Money & Marriage—Making Both Last Beyond the First 5 Years

When it comes to finances, especially in the early years of a marriage, it’s so easy to do things wrong. With so much credit available, the natural tendency is to get caught up with the perceived purchase power but carelessly get carried away far beyond wisdom and means. Many young couples make spending decisions without realizing that they are going to be paying for it for years to come. And the cost isn’t confined to their pocketbook, either. The greatest hit is often to the relationship itself. Stress. Tension. Regret. Mistrust. All this can lead to more friction than a relationship was designed to handle. Core trust can often be broken especially if one spouse talked the other into the purchase in question. You want to do all you can to avoid this sort of pressure.

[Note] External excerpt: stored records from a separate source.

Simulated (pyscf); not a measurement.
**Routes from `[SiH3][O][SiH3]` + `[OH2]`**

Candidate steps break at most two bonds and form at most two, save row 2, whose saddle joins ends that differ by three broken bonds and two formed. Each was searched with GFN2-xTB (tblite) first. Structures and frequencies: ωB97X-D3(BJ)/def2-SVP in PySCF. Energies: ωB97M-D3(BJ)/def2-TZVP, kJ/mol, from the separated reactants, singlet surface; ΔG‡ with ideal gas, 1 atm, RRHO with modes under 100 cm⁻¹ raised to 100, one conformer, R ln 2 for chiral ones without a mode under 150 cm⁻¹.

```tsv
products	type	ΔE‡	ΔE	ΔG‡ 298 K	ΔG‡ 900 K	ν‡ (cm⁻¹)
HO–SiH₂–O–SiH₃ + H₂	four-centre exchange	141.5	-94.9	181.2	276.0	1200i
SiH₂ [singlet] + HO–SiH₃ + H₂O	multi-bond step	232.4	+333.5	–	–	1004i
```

Maybe you’re reading this and saying, “Help! I think we are messed up financially already.” Or maybe you haven’t gone too far down that road yet but you want to avoid the debt potholes. Either way, the more healthy financial principles you can apply the better. The following is some basic budgeting guidelines that will help your marriage grow beyond the first five years and do better financially as well.

Make a Simple Budget – Don’t Make Excuses, Just Do It!

The first step is to create your household budget. If the word ‘budget’ freaks you out, call it a spending plan. Whatever you call it, it’s got to be done because if you don’t have at least a rough roadmap of where you’re trying to go financially, you’ll end up lost, hit every pothole in sight, and end in the ditch economically. Don’t fool yourself. You don’t want to go there.

Every couple has to talk through the issues of money, bills, income and expenses. They need to come to understand their spending habits and their saving goals. Priorities must be agreed on and set. Here is a set of questions that you should begin talking through with your spouse to create financial unity:

  • What are your short-term and long-term goals financially?
  • How will you set your spending priorities?
  • What are needs and what are wants? How do we determine?
  • How much credit should we be allowed to use as a couple?
  • Who is the saver, and who is the spender?
  • How important is savings and what percentage of our income should we start with?
  • Will you each have your own discretionary money monthly that you can spend as you want?
  • How will you make your financial decisions?
  • How are you going to track income and expenses?
  • Who is going to be the spouse responsible for paying bills and monitoring spending?
  • Who should you trust to get good advice from on basic budgeting and financial planning?

There are a lot of spending decisions that need to be figured out in the first few years of marriage. Talk openly. Be realistic. Don’t fool yourself. Don’t live at a level of spending you honestly can’t afford.

Financial troubles come when you don’t look realistically at these questions above. Here are a few more specifically on getting your “BUDGET” started. When you’re putting together your first budget, walk through the following steps.

Budget Steps

  1. Start by writing down how much money comes in from all sources each month?
  2. Next, write out all your monthly expenses for all your regular payments – rent, car, school loans, phone, TV, cable, Internet, utilities, phone and more.
  3. Then, estimate a reasonable amount for monthly spending on the other necessities like food, gas, clothing, etc.
  4. Add in those annual costs like health care, house, car and life insurance that you might pay annually but need to budget monthly.  What is the average cost monthly of these yearly expenses?
  5. Are you saving 5-10%? Add in some for saving even if it is saving for a project or a bigger agreed upon purchase. Put that in the budget too.
  6. Add these all up and compare the total to your income. Realize that what is left over is what is truly discretionary.
  7. How much money do you have at your disposal for any extras? How will you spend whatever is left over?
  8. What kinds of things are you going to allow yourselves to splurge on?
  9. Now make the tough decisions of what you will need to cut to make your budget work.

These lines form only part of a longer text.